“A stock market index tracks the performance of a group of stocks or assets and gives investors a efficient way to gauge the overall health of the market.” – Anthony De Santis
Some background on market indices
Although you might think of stock market indices as products of the modern information age, they’ve been around since 1884 when Wall Street Journal co-founder Charles Dow started the Dow Jones Transportation Average (DJTA.) The original DJTA consisted of nine railroads, eleven transportation companies, and two non-railroad companies. Twelve years later, Dow and his colleagues conceived the better-known Dow Jones Industrial Index (DJIA).
Around 5,000 indexes in the United States are attempting to make it more straightforward for investors to determine when markets are “up” or “down” and analyze their overall health.

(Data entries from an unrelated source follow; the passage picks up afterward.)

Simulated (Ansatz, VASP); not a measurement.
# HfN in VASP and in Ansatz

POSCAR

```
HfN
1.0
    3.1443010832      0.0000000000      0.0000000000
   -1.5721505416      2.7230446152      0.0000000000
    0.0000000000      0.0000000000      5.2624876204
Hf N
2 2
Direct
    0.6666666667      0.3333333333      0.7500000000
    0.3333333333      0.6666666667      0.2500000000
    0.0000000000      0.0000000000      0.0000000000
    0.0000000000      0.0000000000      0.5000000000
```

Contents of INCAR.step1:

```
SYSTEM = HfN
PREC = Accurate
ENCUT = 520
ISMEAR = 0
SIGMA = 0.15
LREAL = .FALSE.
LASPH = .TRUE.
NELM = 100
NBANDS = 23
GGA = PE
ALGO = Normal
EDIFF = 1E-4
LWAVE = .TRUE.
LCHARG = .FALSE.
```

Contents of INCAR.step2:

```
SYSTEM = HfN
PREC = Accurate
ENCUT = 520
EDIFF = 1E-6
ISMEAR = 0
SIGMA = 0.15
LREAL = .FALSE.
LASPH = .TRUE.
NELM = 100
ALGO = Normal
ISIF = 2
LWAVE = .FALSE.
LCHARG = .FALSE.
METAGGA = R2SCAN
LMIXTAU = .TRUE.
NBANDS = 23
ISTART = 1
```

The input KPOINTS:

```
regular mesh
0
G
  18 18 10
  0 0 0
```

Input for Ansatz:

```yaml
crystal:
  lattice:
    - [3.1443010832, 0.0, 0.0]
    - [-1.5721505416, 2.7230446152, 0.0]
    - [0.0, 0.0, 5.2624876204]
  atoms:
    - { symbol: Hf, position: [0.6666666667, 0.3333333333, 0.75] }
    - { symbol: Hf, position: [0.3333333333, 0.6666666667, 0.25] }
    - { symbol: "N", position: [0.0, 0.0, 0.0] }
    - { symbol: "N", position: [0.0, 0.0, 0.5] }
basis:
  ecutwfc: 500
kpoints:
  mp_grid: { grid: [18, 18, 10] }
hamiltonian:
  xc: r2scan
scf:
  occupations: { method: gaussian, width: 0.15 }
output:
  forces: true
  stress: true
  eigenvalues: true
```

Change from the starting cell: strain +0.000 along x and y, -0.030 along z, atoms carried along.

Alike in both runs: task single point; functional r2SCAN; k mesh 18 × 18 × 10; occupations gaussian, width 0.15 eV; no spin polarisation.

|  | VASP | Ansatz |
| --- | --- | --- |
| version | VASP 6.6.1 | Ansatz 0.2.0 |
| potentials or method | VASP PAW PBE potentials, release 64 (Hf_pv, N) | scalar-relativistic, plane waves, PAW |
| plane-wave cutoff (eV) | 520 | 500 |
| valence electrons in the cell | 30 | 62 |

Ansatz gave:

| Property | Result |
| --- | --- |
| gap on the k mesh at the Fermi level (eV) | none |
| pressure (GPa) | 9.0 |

As mentioned, a market index’s usefulness is in tracking the performance of certain groups of stocks, bonds, or other types of investments. Rather than monitoring millions of stocks individually, investors can follow selected indices such as DJIA, Nasdaq, or the Wilshire 5000, which includes all US stocks. Early indices had limited usefulness due to their highly concentrated nature and idiosyncratic calculations. Indexes are often grouped around a particular sector with no set size. For instance, the CRSP index has nearly 3,700 companies listed, while the DJIA indexes only 30.
The S&P is often cited as the first beneficial modern benchmark and remains popular with investors. In 1957, the S&P 500 index was introduced to give investors a more diversified market-cap-weighted selection of stocks. Since the S&P’s inception, more asset classes have been mapped out, such as bonds, which got their first index in 1973. The worldwide success of exchange-traded funds (ETFs) ensures the growth of indices will continue in the future.
What about indexed annuities?
Fixed indexed annuities (FIAs) are financial instruments offering minimum guaranteed interest rates combined with interest rates linked to a particular market index. Most indexed annuity products use broad, well-established indices such as the S&P 500 Composite Stock Price Index. A few fixed annuity products offer you the option of selecting more than one index. Designed to allow investors to participate in some market gains while protecting against downside risk, fixed-indexed annuities are an increasingly popular choice for pre-retirees and retirees.
FIAs are not the right choice for everyone. If you’re considering an FIA, it is critical to understand that this particular product can be somewhat complicated compared to other investments. For example, multiple indexing methods are used to calculate an FIA’s gains. You’ll need to know how your annuity was calculated because different ways impact the amount of interest credited to your account. That’s why it can be challenging to compare one fixed annuity product to another.
I advise anyone who wants to add a fixed-index annuity to their portfolio to do your research and due diligence instead of relying on what an annuity salesperson tells you.
It would help if you also spent time with a qualified retirement and income specialist who can give you an in-depth evaluation of the annuity you’re considering and answer all your questions.